The Nanoleaf (Nanolight if you go by the Kickstarter page), a high-efficiency LED bulb, made waves in both Kickstarter and the LED lighting community at the start of this year when the project picked up over 5,000 backers and $273,000 in crowdfunding. The Nanoleaf didn’t just turn heads because of its unusual design, it was billed as the“most energy efficient [LED bulb] on the planet”. Not being an LED manufacturer and seemingly possessing no special technology, this was a rather incredible claim.
Producing 1600 lumens while running at 12W, the Nanoleaf was slated to put out an incredible 133 lumens-per-watts, or roughly double that of a standard consumer LED bulb. 1600 lumen (100W-equivalent) LED bulbs are still relatively rare, but Philips has one that sells for $40 and runs at 22W. (That’s 80.9 lumens-per-watt if you don’t have a calculator handy.) So how did this team of three use $273,278 to produce a bulb that — on paper — could wipe the floor with Philips’ long-awaited 100W-equivalent LED? As you probably guessed, once the product left the paper and arrived in people’s homes, things weren’t so simple.

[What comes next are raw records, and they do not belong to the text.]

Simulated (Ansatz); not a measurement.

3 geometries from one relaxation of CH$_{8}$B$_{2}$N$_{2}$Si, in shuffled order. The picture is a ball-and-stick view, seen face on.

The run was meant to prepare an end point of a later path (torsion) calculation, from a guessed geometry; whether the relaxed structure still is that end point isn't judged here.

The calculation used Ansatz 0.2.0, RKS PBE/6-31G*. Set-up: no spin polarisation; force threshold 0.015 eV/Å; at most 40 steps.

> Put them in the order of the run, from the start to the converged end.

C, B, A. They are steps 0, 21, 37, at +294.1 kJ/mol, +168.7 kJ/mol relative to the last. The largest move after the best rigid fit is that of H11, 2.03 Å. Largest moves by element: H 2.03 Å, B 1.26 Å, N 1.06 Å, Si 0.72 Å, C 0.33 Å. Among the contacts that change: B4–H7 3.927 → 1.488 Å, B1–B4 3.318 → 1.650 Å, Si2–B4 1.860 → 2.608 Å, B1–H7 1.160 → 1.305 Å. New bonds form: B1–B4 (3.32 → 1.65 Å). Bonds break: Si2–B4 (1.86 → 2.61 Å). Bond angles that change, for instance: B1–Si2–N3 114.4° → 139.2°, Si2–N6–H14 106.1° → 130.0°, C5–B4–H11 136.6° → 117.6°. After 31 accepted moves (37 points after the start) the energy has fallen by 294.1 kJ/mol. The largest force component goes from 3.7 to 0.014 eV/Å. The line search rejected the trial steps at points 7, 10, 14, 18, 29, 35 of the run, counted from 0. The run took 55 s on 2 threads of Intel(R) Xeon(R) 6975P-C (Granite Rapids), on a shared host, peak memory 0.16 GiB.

These two images offer the best explanation I could think of. First, the 10W, 1200 lumen Nanoleaf LED bulb that I purchased.
And now, a $12 Cree LED bulb, available at any Home Depot store.
Images are cropped, but otherwise unedited.
You can see a significant difference between the two, even though these are just standard smartphone shots. Nanoleaf, curiously, did not include any mention of CRI or color temperature in its original Kickstarter posting. This, of course, wasn’t a great sign.
The intended color temperature was apparently 4000K, but the team ended up going with a less harsh 3500K. The decision was made clear in a comment on March 4 (funding closed on March 8). After some questions, it turned out that the CRI would be “about 70,” a fact that was added to the Kickstarter’s FAQ page at some point. That’s quite low for consumer lighting, with a color rendering index of 80 generally being seen as an acceptable starting point (thanks in part to 80 being the minimum number for Energy Star approval). It’s not clear what the Nanolight’s actual CRI is, but it’s not great.
The full FAQ answer goes as follows (emphasis not added): “There is always a trade off between efficiency and CRI. For the moment, NanoLight’s CRI is about 70 and we are working to increase this factor as much as we can WITHOUT decreasing the efficiency.”
Integrating sphere, used for lamp testing.
Increasing CRI without decreasing efficiency is a great concept, as would be driving more using the same amount of gas. The problem, as so often is the case, is that there are direct tradeoffs for these things. If you want more efficiency, that means less light quality (providing you don’t bring any technological improvements to the table). The Nanolight team could have hit a CRI of 80, 90, or even 95 easily enough with the right LEDs and/or the use of different phosphor, it would just have lost efficiency each step of the way. And, unfortunately, by the time the Nanoleaf got to an acceptable CRI level, the product would likely have been left with a bulb that performed just like a standard LED offering but that used their unorthodox origami design. In other words, the Nanoleaf is an interesting concept but you can’t get something for nothing.
It’ll be up to the project’s backers to decide if they feel the team was less than fully transparent about the performance of the bulb. As a backer, I can say that I’m disappointed with the end result and don’t feel it’s good enough for indoor use in a residential setting. This is exactly why LED lamp manufacturers like Philips, Cree, and Switch talk so much about light quality and resist getting into an efficiency arms race with one another — the companies know things will not end well. Maybe this all amounts to another problem with Kickstarted hardware, maybe it doesn’t. Most comments on the Nanoleaf’s page have to do with slow product delivery, not light quality.
Most consumers don’t know about things like CRI and color temperature, they just know when they see a light that doesn’t work for them, which is what happened with many CFLs and what larger manufacturers took pains to avoid with LEDs. So far it’s going well, but if we start demanding unrealistic efficiency numbers there is going to have to be a tradeoff that we’re not happy with.